Tag Archives: travel

photo friday: i can see for miles, and miles, and miles, and miles

18 May

When I look at these rows and rows of barrels of rum, all I can think of are those cartoons where dudes lose all their clothes and have to wear a barrel over their nudie-tudiness and that barrel is held up by suspenders.

I mean, really, that’s just preposterous.

Two measly suspenders will NOT hold up a barrel. You’d need at least seven.

 

photo friday: tree huggers

27 Apr

So, my sweet friend Annliese has a theory that a person’s aura/persona can be summed up metaphorically in some form of produce. I have yet to discern what my personal produce is, but Annliese has determined that hers is a papaya. I have no idea how she came to this conclusion, but either way, every time I see papaya I think of my friend.

When we were in St. Croix there were multiple papaya trees outside our cabin, and I blew up Annliese’s phone, of course, to tell her so.

I named this one Annliese.

march photo challenge: day thirty

7 Apr

Today’s theme: MIDDLE

Through the center window. Not such a bad view for lunch.

march photo challenge: day twenty-eight

7 Apr

Today’s theme: MATERIAL

A capture of Point Udall, the eastern most point of the United States’ territory. If you get up early enough and head out there, you can be one of the first people in the country to see the sunrise. But that, as I mentioned, would mean getting up early, and I don’t think that’s what you’re supposed to do on vacation.

photo friday: knock three times

30 Sep

I’m not exactly sure why, but this is my friend Piglet’s favorite photo from all 17 million photos I took while I was in Morocco last January. Piglet says that she sees it as being the cover of my first book.

If I squint closely, maybe I can, too.

Though that means I’d have to…you know…come up with a story to read once one opens that door.

Don’t worry, Interwebers.

I’m working on it.

laboriously trying to do no work whatsoever

5 Sep

Swede and I were in Harper’s Ferry for part of this past weekend, doing our best to not labor…at all. Between ziplining, draft beers, late-night pizza runs and waltzing back and forth over the area where the Shenandoah and Potomac rivers meet (also now known as the Potomadoah for all you cool kids out there), I think we did pretty well in our efforts.

The most laborious part of this overnight jaunt was walking around Harper’s Ferry, which, if you’ve never been there, is apparently entirely uphill. Both ways. Though it thankfully wasn’t two miles, and it was not in the snow.
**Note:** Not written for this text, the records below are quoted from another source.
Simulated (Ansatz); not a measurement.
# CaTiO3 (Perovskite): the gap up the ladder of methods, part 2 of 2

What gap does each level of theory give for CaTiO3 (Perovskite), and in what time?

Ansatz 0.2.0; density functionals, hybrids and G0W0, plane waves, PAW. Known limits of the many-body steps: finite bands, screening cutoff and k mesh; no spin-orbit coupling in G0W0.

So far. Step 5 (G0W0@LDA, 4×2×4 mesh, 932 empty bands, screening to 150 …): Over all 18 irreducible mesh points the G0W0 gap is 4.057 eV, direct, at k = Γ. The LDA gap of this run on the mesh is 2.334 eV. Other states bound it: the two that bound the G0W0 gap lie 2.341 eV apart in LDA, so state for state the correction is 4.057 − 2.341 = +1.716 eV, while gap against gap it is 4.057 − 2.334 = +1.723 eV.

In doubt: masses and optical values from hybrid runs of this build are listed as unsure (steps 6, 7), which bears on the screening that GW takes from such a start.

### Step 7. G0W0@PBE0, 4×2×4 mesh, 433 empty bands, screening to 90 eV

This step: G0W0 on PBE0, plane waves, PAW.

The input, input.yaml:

photo friday: here comes the sun

10 Jun

On one of the last nights I was in Anchorage, Captain Deb and I drove out to Alyeska to have dinner on top of a mountain in celebration of both of us living through another year. You take a tram to get to the restaurant going up, up, up through the trees and through the clouds until you come through on the other side.

Our reservation happened to be right around sunset, and this was the view from the overlook we happened upon, right before we got seated. Had it not been so Dear Sweet Mary Mother of Jesus cold outside, I probably would have requested that they bring my plate of lamb chops outside, but as it was I settled for a gimlet and a window seat and ate my lamb chops like a civilized person, sans down jacket.

Find out what other people are feeling sunny about on Calliope’s blog for this week’s Photo Friday.

photo friday: interior decorating

8 Apr

Eventually, I will again have a place of my own in which to live and for which to write rent checks, instead of living out of a suitcase and on the kindness of family couches. And eventually said place of my own (again) will have to be decorated.

Too bad I didn’t know I’d be moving when I went to Morocco. I probably could have done some damage at the house-o-rugs shop we visited.

life’s a beach

28 Feb

The day before I left Morocco, Turner and I hopped in the car and headed to Assilah, a small beach town known for its plethora of artists living there. We had some stormy weather on our drive, but by the time we got there it was blue skies and sunshine.

Being the middle of January the town was sleepy, with a few patrons dotting the cafes and looking curiously at the two very, very white girls who were wandering the streets. We stopped and had a lunch of pizzas and diet cokes at a café the size of a roller skate and talked and talked and talked for the longest time about everything under the sun.

If there is one thing Turner and I know how to do—and if there is one thing I miss so very much about my friend living halfway across the world—it is talking about our lives and solving all problems. I can’t stress enough how imperative it is to have a person (or persons) in your life you can tell things to, no matter how crazy it may sound, because you know she has probably felt the same way, experienced the same thing, or in general sure as shit isn’t going to judge you for whatever comes out of your mouth.

Those kinds of friends are hard to come by.

There’s a flair of Spanish and Greek influence to Assilah, and I imagine in the summertime its sleepiness is wide awake and dancing, and the beaches and the boats are crowded with tourists and locals and it’s all full of merriment. Or at least fragrant tagines of lamb.

It was a peaceful way to spend my last day of visiting, even if we did have to use Turkish toilets on the way home. It was the just-right way to end the trip before I had to leave, head back to real life, head back to a six-hour layover in Paris that resulted in several semi-unnecessary duty-free purchases.

Every vacationer should be so lucky.

 

photo friday: fine dining

25 Feb

One of the best things about traveling to foreign countries is partaking of the local cuisine.

What?

I’ve never seen this flavor in the U.S.

Ergo, local.

And yes, if you must know, I do consider potato chips to be cuisine.